Anglo completes demerger of South African thermal coal assets — Thungela debuts on JSE
The offices of Anglo American in the Marshalltown, Johannesburg. (Photo: Chris Ratcliffe / Bloomberg via Getty Images)

Anglo American has completed the demerger of its thermal coal assets in South Africa, giving rise to Thungela Resources, which saw its shares sink on its Monday debut on the JSE.

Coal assets are being treated like lumps of coal in mining portfolios. Coal’s links to the climate crisis and pollution have made shareholders and the wider public leery of fossil fuel. 

Raising finance for new coal projects is increasingly difficult and huge markets like the European Union are planning to impose carbon emissions charges on imported goods. 
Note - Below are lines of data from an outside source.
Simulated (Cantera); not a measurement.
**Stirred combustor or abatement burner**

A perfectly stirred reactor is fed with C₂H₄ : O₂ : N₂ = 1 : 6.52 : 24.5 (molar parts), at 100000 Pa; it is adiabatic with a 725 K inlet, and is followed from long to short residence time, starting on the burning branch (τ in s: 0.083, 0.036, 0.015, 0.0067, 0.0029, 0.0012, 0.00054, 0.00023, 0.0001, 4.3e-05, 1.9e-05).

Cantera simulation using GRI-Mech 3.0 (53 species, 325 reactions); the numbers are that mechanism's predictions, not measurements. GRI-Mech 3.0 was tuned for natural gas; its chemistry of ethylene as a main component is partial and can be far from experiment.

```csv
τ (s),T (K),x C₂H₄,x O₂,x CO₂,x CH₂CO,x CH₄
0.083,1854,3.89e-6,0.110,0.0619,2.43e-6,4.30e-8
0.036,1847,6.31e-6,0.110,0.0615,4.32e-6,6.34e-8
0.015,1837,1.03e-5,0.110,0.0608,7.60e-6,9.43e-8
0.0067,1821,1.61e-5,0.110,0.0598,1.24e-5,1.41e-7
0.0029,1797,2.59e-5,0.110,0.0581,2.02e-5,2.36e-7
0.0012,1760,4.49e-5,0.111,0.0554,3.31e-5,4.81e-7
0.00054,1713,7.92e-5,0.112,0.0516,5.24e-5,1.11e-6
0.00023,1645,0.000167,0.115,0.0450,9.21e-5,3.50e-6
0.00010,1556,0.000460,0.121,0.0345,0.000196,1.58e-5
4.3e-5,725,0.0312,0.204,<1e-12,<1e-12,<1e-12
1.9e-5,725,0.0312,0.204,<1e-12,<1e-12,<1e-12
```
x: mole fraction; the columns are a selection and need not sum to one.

Anglo American is committed to making all its operations carbon neutral by 2040. This makes coal an awkward fit in its portfolio, and shareholders, including the pension board for the Church of England (COE), have been pressing it to exit such assets. And so, as the company announced in April, it has spun off its thermal coal operations in South Africa into a new listed entity, Thungela Resources. 

“Thungela starts its journey today as a high quality independent business. We have every confidence that Thungela will be a responsible steward of what are valuable thermal coal resources in South Africa and will continue delivering value for all its stakeholders and for South Africa as a whole,” Anglo CEO Mark Cutifani said in a statement. 

With the completion of the demerger, Anglo shareholders retain 100% of Thungela’s share capital, with one Thungela share for every 10 Anglo American shares they hold. But these can be traded on the JSE, allowing Anglo shareholders to dump thermal coal or retain or increase their stakes as they see fit. 

One imagines the COE will be dumping its Thungela shares like a hot potato. Thungela itself holds 90% of the thermal coal assets, with 10% held collectively by an employee partnership plan and a community partnership plan.

“As a leading South African thermal coal exporter, Thungela offers investors access to a high-quality thermal coal business with low cash cost and high-margin assets and a strong balance sheet, underpinned by a robust environmental, social and governance (ESG) framework,” said a Thungela statement. 

Anglo remains in the mix for now. It has injected R2.5-billion into its offspring and will provide additional capital until the end of 2022, depending on the prices fetched for its product. 

Anglo will also continue to sell and market Thungela’s export products for the next three years until the company builds its own marketing capacity. A demerger has taken place, but the umbilical cord has not yet been cut. 

On its debut, its share price by mid-afternoon on Monday had fallen 10%, but it is early days. Its debut market value is $250-million and as one Reuters columnist noted, this is just a third of the ebitda (earnings before interest, taxes, depreciation, and amortisation) it is expected to generate this year. 

Speaking of listings, new ones on the JSE are fairly rare events these days, and new listings by mining companies are in the “hen’s teeth” kind of category. 

In response to queries, the JSE said the last mining listing was in 2020, when Sibanye re-listed as Sibanye-Stillwater (its original listing was in 2013). In 2018 Kore Potash plc listed on the JSE.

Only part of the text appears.